The data captured at Jackson Hole with Site Scan for ArcGIS came out phenomenal as a result of the Terrain Follow feature. I don't think we could have captured the data we did without it.
Modeling Ski Slopes with Advanced Drone Mapping Software
When Red Bull sponsored a snowboarding competition at Jackson Hole Mountain Resort, it wanted to create a 3D digital twin (a virtual model of a real-world place) of the slopes that could help snowboarders plan their routes through the challenging terrain. Site Scan for ArcGIS, end-to-end drone mapping software, made this possible.
- Comprehensive planning/execution capabilities eliminated the need for repeat flights.
- The Terrain Follow feature enabled safe, accurate, and automatic image capture.
- Image processing was complete in just a few hours.

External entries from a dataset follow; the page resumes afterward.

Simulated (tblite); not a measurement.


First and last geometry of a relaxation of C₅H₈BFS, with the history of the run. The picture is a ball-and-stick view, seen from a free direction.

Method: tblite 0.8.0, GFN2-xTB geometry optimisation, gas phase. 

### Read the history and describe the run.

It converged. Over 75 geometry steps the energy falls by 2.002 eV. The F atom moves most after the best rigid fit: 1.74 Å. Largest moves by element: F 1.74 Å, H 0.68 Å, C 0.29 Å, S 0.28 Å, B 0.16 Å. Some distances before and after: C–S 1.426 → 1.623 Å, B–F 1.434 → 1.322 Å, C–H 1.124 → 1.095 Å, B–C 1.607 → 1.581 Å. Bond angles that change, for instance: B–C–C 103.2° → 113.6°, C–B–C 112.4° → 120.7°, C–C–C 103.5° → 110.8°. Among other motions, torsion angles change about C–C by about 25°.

The Natural Selection Tour, a snowboarding competition sponsored by Red Bull, brought athletes to Jackson Hole Mountain Resort in February 2021. Because of the challenging terrain and weather conditions, Red Bull wanted to create a tool that would give snowboarders the ability to plan their routes. The company turned to XR Media Group and VCTO Labs, media and technology firms that enlisted the help of drone mapping software. The goal was to give competitors a fully virtual experience before they hit the mountain slopes.
To create the best digital representation of the rugged competition trail with its trees, cliffs, rocks, and jumps, the VCTO team used drones and cutting-edge mapping software Site Scan for ArcGIS to capture high-quality imagery. The new Terrain Follow feature in Site Scan streamlined the collection of imagery by eliminating the need for repeat flights, and the geofence feature allowed the team to automatically stay outside no-fly zones. The team was able to capture and process its data quickly using the automatic and repeatable workflows in Site Scan.
Mapping a mountain—safely, accurately, and automatically
The main objective of capturing drone imagery was to accurately virtualize the competition area. This included natural terrain, snow, trees, boulder fields, and natural and manufactured jumps. Mapping all the obstacles and jumps competitors could encounter on the mountain was a must to generate an authentic 3D digital twin (a virtual model of a real-world place) of the trail for athletes to virtually plan their run on a smartphone.
The rugged terrain—with its high elevation, steep average slope of 45 degrees, and 1,000 feet of elevation difference—made it difficult to fly drones and capture quality imagery. So instead of using time-consuming drone mapping techniques such as tiered area scans, the team turned to Site Scan for ArcGIS—end-to-end cloud-based drone mapping software for imagery collection, processing, and analysis.
Of special interest for this project was the Site Scan feature Terrain Follow, which allows a drone pilot to load 3D terrain data into the mission planning software. Then the drone can automatically follow the ground and keep a consistent flying height. This creates a detailed model of the slope, with constant image overlap and resolution throughout the flight, while maintaining a safe distance from the terrain.
Streamlining imagery collection and processing—even when offline
The team members were able to collect the quality imagery they needed in a matter of hours, despite severe winter weather. Once the team had set up the flights and decided what flight modes to use, the app took care of the rest, and the data captured was excellent. Site Scan is designed to produce high-accuracy and high-resolution outputs safely and efficiently.
With no-fly zones nearby at Grand Teton National Park, the Site Scan geofence feature was beneficial at Jackson Hole Mountain Resort. Enabling a geofence allowed the team to create a flight path that kept the drone within a defined polygon and preselected boundaries, avoiding obstacles while staying outside the no-fly zone.
Because many areas on the mountain lacked cell service, the ability to download maps before a flight and view them offline helped the team as well. Once all the imagery was captured and the team members returned to a location with internet connectivity, they uploaded the data to the cloud in Site Scan Manager for ArcGIS. There, it was processed into a 3D point cloud and mesh as well as a 2D orthomosaic high-definition map and elevation model. The process is fully automatic, enabling the team members to complete processing in only a few hours, well before they even made it back to home base.
Team members shared that the data captured at Jackson Hole with Site Scan for ArcGIS came out as well as it did because of the Terrain Follow feature. They added that the software supporting a full, realistic digital twin and reality capture is significant because so much of the data they captured is spatial. After the Natural Selection Tour project was completed, the resultant 3D model of the Jackson Hole ski area received excellent feedback from Red Bull with the development of this new, automated workflow that can be repeated in the future. Despite risks of using beta software in the field, the project successfully delivered valuable spatial data that can be repurposed for anything else the team at Jackson Hole can imagine.